Sunday, October 11, 2009

Skies of Funny Named Stars

The Man Who Shot Liberty Valance (1962)
directed by John Ford
rating: 5 out of 5 cravats
seen on the screen at the Egyptian Theatre

Seeing The Man Who Shot Liberty Valance on the big screen was probably one of the best movie experiences I've ever had, and this time the new things I noticed all take place at the beginning and the end. I think Syl and I agree that each time we watch the film, we have less and less respect for Ransom Stoddard. Condescending in his average interaction with the good townspeople of Shinbone, he's similarly pathetic throughout the most public example of his "Mr. Law & Order" approach to the eponymous villain: instead of just picking up Tom's steak with a glare, he flops around on the floor and shrilly berates both Doniphon and Valance, making a spectacle of himself and not really convincing (except, I guess, Tom) a soul.
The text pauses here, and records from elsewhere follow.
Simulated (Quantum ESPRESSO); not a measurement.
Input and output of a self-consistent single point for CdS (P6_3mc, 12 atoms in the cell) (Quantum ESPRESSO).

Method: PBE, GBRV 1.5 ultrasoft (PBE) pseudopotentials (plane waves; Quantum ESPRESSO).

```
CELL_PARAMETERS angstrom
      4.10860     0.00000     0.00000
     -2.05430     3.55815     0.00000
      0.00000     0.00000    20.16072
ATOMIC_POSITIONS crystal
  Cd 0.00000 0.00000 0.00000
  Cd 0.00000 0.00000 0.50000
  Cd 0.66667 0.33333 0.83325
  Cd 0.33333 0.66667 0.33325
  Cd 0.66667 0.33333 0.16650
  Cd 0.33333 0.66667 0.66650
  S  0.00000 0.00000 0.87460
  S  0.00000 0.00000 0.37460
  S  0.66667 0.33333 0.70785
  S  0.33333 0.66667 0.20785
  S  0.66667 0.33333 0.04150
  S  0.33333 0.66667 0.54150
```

That Hallie's respect for Stoddard's ideals never translates into love makes the final moment on the train all the more devastating. No one ends up happy in Liberty Valance, least of all the Ericson girl. But even at the revelation of the cactus flowers - at the moment when Ransom extinguishes his match and stares, defeated, at the floor - Stoddard can't come out and promise to take Hallie back home. No, they'll return to Shinbone "after we get that water bill passed," meaning later, meaning - given the rumors that Stoddard is about to be approached to be Vice President - never. Stoddard is the classic New England carpetbagger: show up, steal a good man's sweetheart, and return east, with no mind at all for the ensuing devastation.

But the character who knows all this, besides Hallie, besides Tom, and besides Pompey, is Marshal Link Appleyard. Not only does Link keep his mouth shut about the Stoddards' return to Shinbone for Tom's funeral - surprising everyone who knows Link as a loudmouth, from the man at the train depot to the editor of the Star - but Link has clearly kept his mouth shut about what he knows regarding Hallie and Tom. It's Link who suggests taking Hallie to the abandoned Doniphon homestead, Link who was left in town to be Tom's friend when the Stoddards moved to Washington, and Link who seems, with Pompey and Hallie, to be the last protector of all the damage Ransom Stoddard wrought in his short tenure as citizen of the West. It isn't just Tom's sacrifice that Ranse has to carry, but the weight of that whole, small world. I wish he carried it better.